One approach is to find the minimum distance between the center of the drone and the line.

Write the function that calculates the minimum distance from a point to a line segment. To do this, use pygame.math.Vector2 and the Dot product:

def distance_point_linesegment(pt, l1, l2):
    LV = pygame.math.Vector2(l2[0] - l1[0], l2[1] - l1[1])
    PV = pygame.math.Vector2(pt[0] - l1[0], pt[1]- l1[1])
    dotLP = LV.dot(PV)

    if dotLP < 0:
        return PV.length()
    if dotLP > LV.length_squared():
        return pygame.math.Vector2(pt[0] - l2[0], pt[1]- l2[1]).length()

    NV = pygame.math.Vector2(l1[1] - l2[1], l2[0] - l1[0])
    return abs(NV.normalize().dot(PV))

Find the line segment with the shortest distance in a loop:

def minimum_distance(pt, pointlist):
    min_dist = -1
    for i in range(len(pointlist)-1):
        dist = distance_point_linesegment(pt, pointlist[i], pointlist[i+1])
        if i == 0 or dist < min_dist:
            min_dist = dist
    return min_dist

Create an alert when the distance exceeds a certain threshold:

def game_loop():
    # [...]

    while not gameExit:
        # [...]

        dist_to_path = minimum_distance((X, Y), pointlist) 
        if dist_to_path > 25:  
            pygame.draw.circle(gameDisplay, (255, 0, 0), (X, Y), 25, 4)
        drone(X,Y

        # [...]

---

Another possible solution is to use pygame.Rect.clipline and detect the collision of the line segments and the rectangle surrounding the drone:

def intersect_rect(rect, pointlist):
    for i in range(len(pointlist)-1):
        if rect.clipline(pointlist[i], pointlist[i+1]):
            return True
    return False

def game_loop():
    # [...]

    while not gameExit:
        # [...]

        if not intersect_rect(droneImg.get_rect(center = (X, Y)), pointlist): 
            pygame.draw.circle(gameDisplay, (255, 0, 0), (X, Y), 25, 4) 
        drone(X,Y

        # [...]

Answer 2

The interesting part of the question is of course finding the nearest point on the desired path to the actual position; distance is easy. The hard part of that is in turn identifying the nearest element (line segment) of the path; projecting onto it is also straightforward.

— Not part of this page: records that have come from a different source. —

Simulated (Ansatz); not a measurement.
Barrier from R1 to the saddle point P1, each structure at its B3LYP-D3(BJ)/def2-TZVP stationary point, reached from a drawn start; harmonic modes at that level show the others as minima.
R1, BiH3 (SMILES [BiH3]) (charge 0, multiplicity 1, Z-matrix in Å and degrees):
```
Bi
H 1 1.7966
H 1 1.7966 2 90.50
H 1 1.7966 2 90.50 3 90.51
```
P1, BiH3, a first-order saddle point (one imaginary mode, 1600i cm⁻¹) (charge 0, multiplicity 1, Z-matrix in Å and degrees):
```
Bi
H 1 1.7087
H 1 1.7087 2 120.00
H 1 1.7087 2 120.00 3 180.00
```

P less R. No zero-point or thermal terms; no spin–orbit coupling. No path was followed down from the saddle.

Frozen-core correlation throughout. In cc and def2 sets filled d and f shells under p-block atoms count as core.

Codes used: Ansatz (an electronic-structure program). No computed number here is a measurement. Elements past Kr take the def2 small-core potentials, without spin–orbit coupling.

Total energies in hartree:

If the path is simple enough (in particular, if it doesn’t branch and it’s impossible/disallowed to skip sections at a self-intersection), you can finesse that part by just maintaining that current element in a variable and updating it to the previous or next element when the projection onto one of them is closer than the projection onto the current one. This is a typical algorithm used by racing games to determine the instantaneous order of racers.